I work with glossy com­put­er dis­plays all day, but for a dig­i­tal pic­ture frame, I would still choose a mat­te screen.

For a dark­er set­ting like in a muse­um with lights com­ing down straight from the ceil­ing and the sun­light com­ing through the frost­ed glass, reflec­tions are less of an issue, and glossy screens will look great.

It's a mat­ter of taste and intend­ed appli­ca­tion area.

HDMI Dis­play Con­nec­tor - the only one you need

The Rasp­berry Pi comes with an HDMI con­nec­tor so that is what you should be look­ing for on the mon­i­tor side.

There are adapters from DVI to HDMI but this takes up pre­cious real estate behind your mon­i­tor and the wall, so it is prefer­able to avoid it.

Don't use a VGA to HDMI adapter as the image will be ana­log instead of dig­i­tal and may induce flick­er.

What's impor­tant is the direc­tion of the HDMI con­nec­tor. Make sure that you choose one which points down­wards instead of out­wards as the lat­ter will increase the depth of your pic­ture frame.

If that is not pos­si­ble, there are right angle HDMI cables. When you pick one of those, make sure that the direc­tion of the right angle cable is what you need, most like­ly one that goes upward from your HDMI out­put.

Depth of mon­i­tor - phys­i­cal dimen­sions to make your frame fit nice­ly

The phys­i­cal depth of the dis­play will deter­mine the dis­tance of your frame from the wall.

Over­all mod­ern IPS dis­plays have got­ten quite slim, but there are still sub­stan­tial dif­fer­ences.

Units with an inte­grat­ed pow­er sup­ply are deep­er by design than those with an exter­nal pow­er adapter. And high-end dis­plays tend to be a bit thick­er than basic types.

Unless you want to make a large rec­tan­gle hole in your wall which may not be extreme­ly pop­u­lar with your sig­nif­i­cant oth­er (spousal guid­ance rec­om­mend­ed), you may want to look at the phys­i­cal dimen­sions of the screen.

You will remove the mon­i­tor stand any­way, so you can deduct this when you com­pare screens. The dis­play itself is only about 0.4 in/1 cm thick, but the pow­er sup­ply and the LCD con­troller often take up anoth­er 0.8-1.2 in/2-3 cm.

The back of a dig­i­tal frame makes every home­brew­er proud

Usu­al­ly, the rather bulky pow­er sup­ply is locat­ed in the mid­dle of the dis­play, and you can use the space on the sides to mount your Rasp­berry Pi with its pow­er sup­ply and cables, but that still means that you have a dis­play to wall dis­tance of about 2.7in/7 cm.
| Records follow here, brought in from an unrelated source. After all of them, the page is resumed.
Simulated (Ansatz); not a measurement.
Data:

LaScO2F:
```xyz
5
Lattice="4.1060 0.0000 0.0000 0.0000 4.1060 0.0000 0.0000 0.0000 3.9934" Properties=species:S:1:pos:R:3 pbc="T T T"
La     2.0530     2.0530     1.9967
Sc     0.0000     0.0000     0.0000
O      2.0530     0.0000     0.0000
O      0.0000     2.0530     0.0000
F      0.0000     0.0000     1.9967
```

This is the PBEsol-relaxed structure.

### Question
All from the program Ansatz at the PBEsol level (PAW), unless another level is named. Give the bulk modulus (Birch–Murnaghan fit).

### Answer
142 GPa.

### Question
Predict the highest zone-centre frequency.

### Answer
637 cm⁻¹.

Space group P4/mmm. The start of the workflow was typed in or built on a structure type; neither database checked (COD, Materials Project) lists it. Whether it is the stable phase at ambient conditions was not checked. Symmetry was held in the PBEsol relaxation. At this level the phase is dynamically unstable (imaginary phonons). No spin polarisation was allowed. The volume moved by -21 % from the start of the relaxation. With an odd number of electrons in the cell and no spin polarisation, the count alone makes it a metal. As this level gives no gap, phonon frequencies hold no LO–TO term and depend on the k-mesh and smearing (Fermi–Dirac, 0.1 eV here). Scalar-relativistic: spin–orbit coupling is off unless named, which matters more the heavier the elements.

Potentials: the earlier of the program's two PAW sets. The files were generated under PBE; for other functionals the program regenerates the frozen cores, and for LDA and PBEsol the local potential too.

So assum­ing you have a frame con­struc­tion that has a depth of 1.2in/3 cm, you will end up with a dis­tance between frame and wall of 1.2-1.6 in/3-4 cm which is per­fect­ly fine and help­ful for prop­er ven­ti­la­tion of the elec­tron­ics.

My rec­om­men­da­tion is to look for a screen that has a total net depth (=with­out the mon­i­tor stand) of not more than 1.2-1.6 in/3-4 cm. The final dis­tance to the wall will increase a lit­tle bit any­way with cables.

Pow­er con­sump­tion - don't make your elec­tric­i­ty bill go up

My first dig­i­tal pic­ture frame built in 2005 had an ener­gy con­sump­tion of about 60 watts, my lat­est one from last year only 20 watts. The dif­fer­ence was the more mod­ern IPS tech­nol­o­gy which is a lot more ener­gy effi­cient than the old­er dis­plays.

Less is more cli­mate pro­tec­tion

Elec­tric­i­ty prices vary great­ly from coun­try to coun­try, but as your dig­i­tal pic­ture frame is like­ly to be lit around 16 hours every day, it does make sense to choose a mon­i­tor that is both excel­lent and friend­ly to your wal­let.

A mod­ern 24 inch­es mon­i­tor should not exceed 20 watts in pow­er con­sump­tion with no com­pro­mise on image qual­i­ty. There are even good mon­i­tors that only con­sume 10 watts.

Strip­ping it down to the core - how to peel your com­put­er mon­i­tor

The ques­tion is, how easy it is to take the mon­i­tor apart so that we can put it into the frame.

Usu­al­ly, the mon­i­tor, pow­er sup­ply and LCD con­troller is one unit and you only need to remove the front bezel.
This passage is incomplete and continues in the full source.